Finance’s $1.4T gap between strategy and execution

The finance function is being pulled in two directions. On one hand, many finance leaders are investing in technology and AI across their finance function. On the other hand, despite the technology push, many teams remain stuck in manual processes that consume time and hurt the perception of finance work.
Two new surveys, one from Personiv, a finance and accounting outsourcing firm, and the other from Medius, an AP automation software provider, reveal just how wide this gap has become. Personiv’s 2025 Executive Outlook Pulse Survey focuses on leadership, where CFOs and their fellow executives are responding to volatility with bigger technology budgets, rising capital investments and accelerated AI adoption. Medius’ Hidden Cost of Boring report focuses on the front line, where finance professionals are spending hours each day on repetitive tasks that contribute to a global cost estimated at $1.4 trillion.
Together, the surveys capture two very different realities inside similar organizations, demonstrating that the gap between strategy and execution is widening, and for CFOs, closing it is becoming a strategic priority. While the road to remedy on dreary, manual processes may be insight, it seems to be far from reality at the moment.
Leaders push forward with investments in AI
Personiv’s survey, conducted in the third quarter of this year, got responses from 290 leaders across finance, accounting and the C-Suite. The results show that companies are responding to volatility by leaning in rather than holding back. Six in 10 (60%) of respondents said macroeconomic policy changes had significantly shaped their strategic planning during the first half of 2025, with forecasting and supply chains hit hardest. Over half of companies reported increases in capital spending, operating costs, technology budgets and headcount, with many planning further increases in the months ahead.

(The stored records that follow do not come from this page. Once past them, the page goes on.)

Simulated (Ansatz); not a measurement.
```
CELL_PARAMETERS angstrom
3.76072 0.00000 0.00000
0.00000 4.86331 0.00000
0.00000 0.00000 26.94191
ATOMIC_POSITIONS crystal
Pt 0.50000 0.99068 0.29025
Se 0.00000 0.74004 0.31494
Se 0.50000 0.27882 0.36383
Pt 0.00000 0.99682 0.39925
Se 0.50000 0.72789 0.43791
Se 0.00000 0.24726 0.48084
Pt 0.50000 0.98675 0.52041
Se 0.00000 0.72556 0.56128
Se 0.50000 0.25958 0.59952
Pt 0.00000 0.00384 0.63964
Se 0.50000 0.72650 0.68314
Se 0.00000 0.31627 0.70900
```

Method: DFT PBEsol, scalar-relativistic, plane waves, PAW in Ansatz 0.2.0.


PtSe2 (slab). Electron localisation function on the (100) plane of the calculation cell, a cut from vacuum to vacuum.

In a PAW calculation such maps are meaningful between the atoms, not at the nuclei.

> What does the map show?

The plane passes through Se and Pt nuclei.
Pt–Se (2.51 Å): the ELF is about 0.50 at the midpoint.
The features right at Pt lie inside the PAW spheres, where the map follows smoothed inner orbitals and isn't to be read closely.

AI, the research shows, is becoming central to these strategies. Almost three-quarters (70%) of public companies have embedded AI into compliance, payroll and expense reporting compared with less than half (45%) of private firms.
Leaders in the public space likely view these tools as critical for forecasting accuracy, scenario planning and risk mitigation. Nearly three-quarters of those respondents expect macroeconomic conditions to improve over the next year, reinforcing their willingness to invest despite uncertainty.
Executives are optimistic and focused on agility, but their view of how technology is reshaping finance does not exactly match what is happening in reality.
Repetitive work is causing “brain fade”
Medius’ survey of 1,000 finance professionals across the U.S. and U.K. shows a different reality for many finance professionals. The company estimates that repetitive finance work still carries a global cost of $1.4 trillion, driven by wasted time, errors and turnover risk.
Despite the hype and implementation across larger organizations, many finance teams spend an average of 3.5 hours per day on repetitive tasks, the equivalent of 23 work weeks per year. After just 41 minutes of this work, more than a third (34%) of respondents said they make more errors, 40% feel disengaged and 42% percent struggle to retain information. Medius calls this “brain fade”.
The impact on organizations extends beyond productivity. Nearly all (96%) of finance professionals said repetitive work leads to mistakes. More than half (52%) said those errors increased costs through rework, 51% reported reduced client and supplier trust and 44% linked mistakes directly to revenue loss. Less than four in 10 (38%) of workloads are currently automated, researchers say, even though 77% of respondents believe more automation would reduce burnout.
The contrast between these two surveys reveals a clear operational challenge for CFOs and employees alike. At the top, leaders are betting on AI to drive forecasting improvements, cost control and agility. At the ground level, those strategies are not yet fully reaching the people and processes where they could deliver the most impact. On the contrary, technology in corporate finance may be hindering talent development, as entry-level roles are being scrapped en masse.
This gap also carries both financial and human consequences. Medius found that almost three-quarters (74%) of finance professionals still say they’ve considered quitting their jobs because of repetitive work. Turnover among experienced staff, combined with ongoing hiring challenges in accounting and finance, can undermine the very strategic initiatives executives are funding.
For CFOs, closing this divide requires more than approving technology spend and making smart labor decisions. It means identifying the specific workflows where automation can make the biggest difference, aligning implementation timelines with the business’s operational realities, and investing in the skills needed to make change sticky.